The global economic environment has broadly strengthened, and is likely to improve
further, with much of the growth impetus emanating from advanced economies. However,
global growth still remains uneven with strengthening of the US economy, subdued growth in
the Euro Area and Japan and slowdown in Emerging Markets and Developing Economies (EMDC).
Although full global recovery is a distant prospect, normalisation of fiscal policies is
now on the agenda of governments across the world.
The prices of global energy items and non-fuel commodities reduced by 1% and 1.2%,
respectively, due to lower demand in 2013. However, the decline in commodity prices
reflected disproportionately on consumer inflation. For the advanced countries, consumer
inflation declined by 0.6% to 1.4% in 2013, while in the EMDC it exhibited downward
rigidity and declined marginally by 0.2% to 5.8%.
The policy responses of major central banks (the US, ECB and Japan) no more resemble
the coordination of the earlier years. The US Federal Reserves Quantitative Easing
programme is expected to witness major unwinding before the end of 2014. However,
conditions in Euro Zone and Japan may constrain the European Central Bank (ECB) and Bank
of Japan to scale down monetary expansion programmes. In such a scenario, we may enter
into a new phase of asymmetric policy responses, where both ECB and Bank of Japan will be
expanding, while the US will, in part, contracting. These policy stances may heighten the
uncertainty associated with global growth momentum. The impact on asset prices and
commodity prices thus will remain uncertain.
Indias Economic Scenario
India remains one of the fastest growing economies of the world. However, the
countrys growth momentum has remained subdued for two consecutive years, reflecting
weak and fragile global growth and domestic supply constraints. Indias GDP growth
improved moderately to 4.7% in FY 2013-14 against 4.5% in the previous year, and is
estimated to increase further to 5.3%-5.5% in the current financial year (SBI estimates).
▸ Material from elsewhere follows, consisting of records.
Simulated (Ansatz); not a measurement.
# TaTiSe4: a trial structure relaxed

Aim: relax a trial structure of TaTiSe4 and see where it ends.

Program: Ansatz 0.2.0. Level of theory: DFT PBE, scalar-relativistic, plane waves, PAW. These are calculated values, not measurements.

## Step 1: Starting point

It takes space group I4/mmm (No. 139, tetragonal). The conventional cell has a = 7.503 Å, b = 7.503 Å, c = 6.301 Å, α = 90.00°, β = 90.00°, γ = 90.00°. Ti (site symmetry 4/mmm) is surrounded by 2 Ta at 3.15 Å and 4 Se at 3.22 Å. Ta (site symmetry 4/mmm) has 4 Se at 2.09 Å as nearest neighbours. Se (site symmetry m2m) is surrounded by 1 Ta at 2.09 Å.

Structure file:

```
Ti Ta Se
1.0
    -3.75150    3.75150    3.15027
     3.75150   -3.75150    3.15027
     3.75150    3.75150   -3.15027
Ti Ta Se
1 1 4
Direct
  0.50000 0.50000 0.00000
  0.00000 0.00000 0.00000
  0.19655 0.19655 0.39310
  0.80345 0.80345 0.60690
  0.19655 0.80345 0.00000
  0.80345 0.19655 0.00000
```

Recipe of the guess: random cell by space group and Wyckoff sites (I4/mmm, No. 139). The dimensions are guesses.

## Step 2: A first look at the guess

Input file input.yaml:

The forecast for below normal rainfall in current fiscal does not augur well for
agricultural production. There were also unseasonal rains, accompanied by hailstorm and
frost during early part of March 2014 in various parts of the country, adversely impacting
Rabi crops. However, the good thing is that, led by higher crop production, agricultural
GDP including allied sector is poised to grow by 4.7% in FY 2013-14, over three times
higher than 1.4% in the previous year. Industrial growth continues to remain sluggish due
to lackluster investment climate, stalled projects and subdued consumption demand.
Persistent contraction in the mining sector, owing to regulatory and environmental hurdles
also contributed to the overall decline in industrial activity.
However, the electricity sub-sector grew smartly by 5.9% in FY 2013-14 against 2.3% in
the previous year. It continued to generate some optimism amidst a bleak industrial
scenario, but its buoyancy was clearly inadequate to counter the weakness of other
constituent sectors. With the formation of a stable Government at the Centre with renewed
focus on reforms, economic activity across all sectors is likely to pick up pace.
Inflation, both Wholesale Price Index (WPI) and Consumer Price Index (CPI), remains a
matter of concern. Both the build-up of inflation during April - November 2013 and the
subsequent fall in inflation during December - February 2013-14 was driven by food prices.
During the period June - December 2013, inflation in food articles remained in
double digits, while in manufactured products it was stable at around 3% throughout the
year. In fuel and power sector, inflation rose to 8.9% in April 2014 from 8.3% in April
2013. The core inflation remained below 3% during April November 2013 but
thereafter rose gradually to 3.50% by end of March 2014. However, it again declined to
3.40% in April 2014.
The Indian economy is now on the threshold of a major transformation, with expectations
of policy initiatives by the newly elected Central Government.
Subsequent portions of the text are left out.